ROANOKE TIMES

                         Roanoke Times
                 Copyright (c) 1995, Landmark Communications, Inc.

DATE: THURSDAY, May 10, 1990                   TAG: 9005100484
SECTION: EDITORIAL                    PAGE: A15   EDITION: METRO 
SOURCE: RICHARD MORIN
DATELINE:                                 LENGTH: Long


15 YEARS LATER

THREE BOYS who received high school diplomas with me 23 years ago next month would die in Vietnam. John Burich, a grade-school friend, was one. He died in 1969 and left behind a 19-year-old widow, also a friend and also a graduate of the San Pedro (Calif.) High School class of '67.

Fifteen years after its ungraceful end, the Vietnam War continues to invoke conflict, fascination and memories. Vietnam recently made the cover of Time magazine. ABC News recently broadcast a special on Vietnam and Southeast Asia. The Khmer Rouge continues to rage across the killing fields of Cambodia.

Americans remain understandably preoccupied with Vietnam and the war. A Gallup survey in 1987 asked a national sample of adults which of a list of 13 events in this century most shaped their views. The Vietnam War (19 percent) led that list, followed by the Great Depression (12 percent) and the Reagan presidency (10 percent).

The debate over Vietnam has changed surprisingly little from the early '70s. Great division still exists over whether we should have been involved in that war. A majority of Americans remains sharply critical of the way the war was conducted.

Four years ago, The Washington Post and ABC News asked a national sample of adults whether, in hindsight, the United States should have avoided sending troops to Vietnam, or should have sent troops but "gone all out to win the war."

About half - 54 percent - said the United States should not have sent troops. Another 36 percent said the United States was right to have entered the war and should have "gone all out to win." The rest were undecided.

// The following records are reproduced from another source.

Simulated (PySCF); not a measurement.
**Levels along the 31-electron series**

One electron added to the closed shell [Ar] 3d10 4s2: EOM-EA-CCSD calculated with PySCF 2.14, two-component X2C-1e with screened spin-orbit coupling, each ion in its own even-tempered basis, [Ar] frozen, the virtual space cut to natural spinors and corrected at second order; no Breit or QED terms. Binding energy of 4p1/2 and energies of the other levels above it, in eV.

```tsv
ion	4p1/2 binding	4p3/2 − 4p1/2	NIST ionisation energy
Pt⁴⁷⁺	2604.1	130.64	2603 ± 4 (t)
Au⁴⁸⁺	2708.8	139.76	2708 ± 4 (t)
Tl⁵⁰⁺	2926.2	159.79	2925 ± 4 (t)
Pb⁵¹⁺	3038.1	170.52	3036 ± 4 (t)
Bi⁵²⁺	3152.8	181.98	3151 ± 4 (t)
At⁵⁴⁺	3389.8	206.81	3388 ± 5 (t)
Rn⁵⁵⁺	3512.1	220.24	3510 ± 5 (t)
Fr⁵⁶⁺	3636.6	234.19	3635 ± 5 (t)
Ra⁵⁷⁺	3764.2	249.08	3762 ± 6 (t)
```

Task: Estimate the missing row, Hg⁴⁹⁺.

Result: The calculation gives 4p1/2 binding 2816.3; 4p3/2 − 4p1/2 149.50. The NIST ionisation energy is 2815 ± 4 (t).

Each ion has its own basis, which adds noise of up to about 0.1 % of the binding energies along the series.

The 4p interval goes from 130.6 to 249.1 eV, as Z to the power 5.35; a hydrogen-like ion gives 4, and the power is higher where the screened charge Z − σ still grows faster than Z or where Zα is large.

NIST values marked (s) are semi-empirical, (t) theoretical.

Support for Vietnam was greatest among older people, the generation who lost children in the war. That generation's children, the Baby Boomers, remain strongly opposed, and the attitudes of younger Americans suggest great ambivalence to the war.

An April survey by Yankelovich Clancey Shulman for Time magazine produced roughly similar results: 57 percent said the United States was wrong to have gotten involved in the Vietnam War, 29 percent said it was right and 14 percent were undecided.

And a recent Gallup poll found that 74 percent of those interviewed agreed that the "United States made a mistake sending troops to fight in Vietnam." In 1966, only 35 percent expressed a similar view.

Americans continue to believe it was the politicians who lost the war. A survey by Market Opinion Research in 1988 found that by more than a 2-1 ratio, people agreed with this statement: "We lost the Vietnam War because American political leaders did not give U.S. armed forces the full support they needed to win."

Vietnam has become a touchstone, a political reference point in the late 20th century. God help the president if his latest foreign adventure reminds the public of Vietnam. The phrase "Another Vietnam," like the phrase "another Watergate," resonates deeply with many Americans.

A few months ago, The Post and ABC News asked this question on one of our national polls: "Do you think the United States is heading for the same kind of involvement in Colombia as it had in the Vietnam War, or do you think the United States will avoid that kind of involvement this time?"

Similar questions were asked by The Post and other news organizations about the Panama invasion last December, about El Salvador and Nicaragua a few years ago, about Libya after our air strike against Gadhafi, after Marines were slaughtered in Lebanon, and after the Grenada invasion. (For the record, in each case a majority thought those actions would not lead to another Vietnam.) So it may be that one of the greatest contributions of Vietnam is to serve as a bad example.

What lessons, if any, have people learned from Vietnam? The Market Opinion Research survey two years ago attempted to answer that question.

The pollsters asked if "the Vietnam War showed that we should never again fight a ground war in Asia." No, it didn't show that, said a plurality of those interviewed.

Did it show that we've got to ban graphic TV coverage of the horrors of combat if "we are ever again to fight a tough war?" No, it didn't show that either, said more than half of those questioned. Perhaps it showed that "the U.S. cannot fight and win a guerrilla-type war." A majority again disagreed.

So what did we learn from Vietnam? The two lessons Americans said they learned were rather simple, according to the poll. Three out of four said Vietnam proved that "we should not send troops to support an ally government that does not have the support of most of its own people." And a similarly large majority also said the war showed that "the U.S. government must have the support of all its people in order to wage a war against another country."

Those are the lessons of Vietnam. They are such obvious lessons, so painfully learned.

A Gallup survey for the National Geographic Society found in 1988 that only 32 percent of a national sample of adults could correctly locate Vietnam on a map of the world.

And a more recent Gallup poll asked this question: "In the Vietnam War, was the U.S. fighting on the side of the North Vietnamese or the South Vietnamese?" A third of those interviewed didn't know, or got it wrong - including 19 percent who said the United States fought with the North Vietnamese.